Urgent external assistance of some $6 million is needed over the next two to three months to help the herders make it through to spring, an F.A.O. rapid-needs assessment on the impact of the disaster has found.
A spell of intense cold followed a very dry and long summer and autumn, which produced insufficient fodder to feed livestock during the winter months. Such extreme weather is known locally as a Dzud. The continuing Dzud has resulted in huge livestock losses, with 1.7 million deaths counted as of Jan. 31. If current conditions persist, the government estimates that losses could reach 3 million to 4 million head of livestock by spring.
One-third of the Mongolian population lead nomadic lives and depend entirely on livestock for a living. Their cattle, sheep, goats, horses and camels are the main household asset and are perishing from cold, exhaustion or starvation. Total economic losses so far are estimated at $62 million. Substantial numbers of wildlife are also dying.
Fourteen of Mongolia’s 21 provinces are considered seriously affected. In eight provinces, 21,000 herder families owning between 100 and 300 head of livestock each have lost more than 50% of their herds, according to the F.A.O. assessment mission.

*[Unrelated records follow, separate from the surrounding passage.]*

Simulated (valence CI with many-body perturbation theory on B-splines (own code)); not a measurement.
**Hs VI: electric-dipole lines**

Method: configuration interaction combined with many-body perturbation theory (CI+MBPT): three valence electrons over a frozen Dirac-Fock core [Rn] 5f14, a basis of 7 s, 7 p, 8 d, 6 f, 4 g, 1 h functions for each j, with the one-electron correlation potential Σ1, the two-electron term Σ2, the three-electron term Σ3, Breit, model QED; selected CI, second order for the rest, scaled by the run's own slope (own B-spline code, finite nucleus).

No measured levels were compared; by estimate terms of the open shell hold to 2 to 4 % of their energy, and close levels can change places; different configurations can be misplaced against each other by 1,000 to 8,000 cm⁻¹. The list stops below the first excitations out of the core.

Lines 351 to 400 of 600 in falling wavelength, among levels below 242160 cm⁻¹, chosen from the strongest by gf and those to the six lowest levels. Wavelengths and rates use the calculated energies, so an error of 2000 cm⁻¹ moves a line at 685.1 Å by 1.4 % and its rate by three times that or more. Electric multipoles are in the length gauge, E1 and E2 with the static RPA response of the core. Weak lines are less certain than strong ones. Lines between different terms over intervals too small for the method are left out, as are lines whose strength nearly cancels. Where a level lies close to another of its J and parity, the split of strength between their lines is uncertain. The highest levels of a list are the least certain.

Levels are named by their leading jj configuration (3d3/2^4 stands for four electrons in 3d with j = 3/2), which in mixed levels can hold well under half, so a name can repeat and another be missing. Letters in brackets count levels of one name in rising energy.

The F.A.O. mission stressed the urgent need to strengthen household food security for the most vulnerable families to prevent further loss of their assets, and proposed immediate livestock input support for the most vulnerable herders as a top priority. In parallel, fodder, supplementary feed and veterinary care is urgently needed for weak and stressed animals until mid-April, with funding requirements of $6 million.